Sunday, July 27, 2008

To Sinicize the Games

Before going to China, I'd never put much thought into what it meant to localize a video game. Now I see why this process would be costly and lengthy. It means, in this context, to subtitle or dub over all the text in a video game. English, German, Spanish, French, Japanese- these languages seem to be prime for localization teams, probably because of the video game playing populaces of nations speaking those languages.

In China, I found that many games were not localized. A game might have a Chinese package, and a Chinese name, but the game itself was entirely in English more often than not. I suspect this is why the majority of video game magazines at the newsagents were of the 'strategy guide' variety, which is fancy way of saying "how to beat this game step by step."

One game which is localized, or Sinicized rather, is World of Warcraft, and it's now a massive source of income for Blizzard (which should be Blizzard Activision now, for budding stock traders). It's probably not a coincidence that it's a game which can't be pirated. It can only be played with an account kept on official servers, so there seems to be no way of getting it for free. Apart from WoW, Chinese gamers are relatively ignored; I'm not even sure if games made within China, such as the recent Splinter Cell game by Ubisoft Shanghai, get Sinicized.

What's interesting though is that Chinese netizens have taken the matter into their own hands, and release 汉化 (han4 hua4, 'Sinicized') versions of the games for free on the internet. It's probably the case that because of the rampant media piracy in China, the software developers/publishers/distributers don't feel it's worth the investment to Sinicize their products. But the lack of official Chinese language software is no doubt part of the problem now, and those in charge would be better off with a carrot rather than a stick approach to solving it.

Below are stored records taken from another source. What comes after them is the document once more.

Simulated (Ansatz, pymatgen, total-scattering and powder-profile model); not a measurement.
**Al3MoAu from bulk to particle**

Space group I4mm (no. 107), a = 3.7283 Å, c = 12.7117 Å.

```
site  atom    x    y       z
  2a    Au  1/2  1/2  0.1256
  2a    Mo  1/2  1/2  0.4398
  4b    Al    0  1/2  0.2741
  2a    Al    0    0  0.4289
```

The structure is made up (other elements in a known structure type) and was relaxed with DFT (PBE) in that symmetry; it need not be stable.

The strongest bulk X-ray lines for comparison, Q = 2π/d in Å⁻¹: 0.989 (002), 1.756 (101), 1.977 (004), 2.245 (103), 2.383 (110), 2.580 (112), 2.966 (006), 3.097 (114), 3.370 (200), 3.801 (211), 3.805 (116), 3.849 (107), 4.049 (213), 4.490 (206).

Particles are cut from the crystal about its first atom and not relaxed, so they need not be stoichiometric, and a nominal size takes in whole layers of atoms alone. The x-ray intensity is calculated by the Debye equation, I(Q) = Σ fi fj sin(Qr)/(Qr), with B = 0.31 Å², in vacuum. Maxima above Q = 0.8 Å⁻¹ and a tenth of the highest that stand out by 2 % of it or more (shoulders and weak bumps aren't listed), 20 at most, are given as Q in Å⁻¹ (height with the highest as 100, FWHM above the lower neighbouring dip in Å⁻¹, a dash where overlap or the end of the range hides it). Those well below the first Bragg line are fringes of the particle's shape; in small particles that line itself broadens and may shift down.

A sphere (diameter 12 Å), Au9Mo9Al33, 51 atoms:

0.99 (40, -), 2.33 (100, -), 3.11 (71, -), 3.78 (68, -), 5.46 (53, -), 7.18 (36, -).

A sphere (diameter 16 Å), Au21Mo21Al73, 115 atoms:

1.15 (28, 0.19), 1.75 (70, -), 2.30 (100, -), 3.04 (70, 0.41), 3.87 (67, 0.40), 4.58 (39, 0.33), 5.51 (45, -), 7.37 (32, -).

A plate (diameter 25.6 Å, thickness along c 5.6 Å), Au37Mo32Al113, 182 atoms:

And on top of that, I'd like to add, that playing video games in Chinese is one of my favourite ways of learning the language. There's nothing like having to solve an interactive puzzle in Chinese. Anyway, enough nerd-speak for now...

3 comments:

Anonymous said...

quite interesting read. I would love to follow you on twitter. By the way, did you hear that some chinese hacker had hacked twitter yesterday again.

Anonymous said...

very useful post. I would love to follow you on twitter. By the way, did you guys learn that some chinese hacker had hacked twitter yesterday again.

Anonymous said...

very useful post. I would love to follow you on twitter. By the way, did you guys know that some chinese hacker had hacked twitter yesterday again.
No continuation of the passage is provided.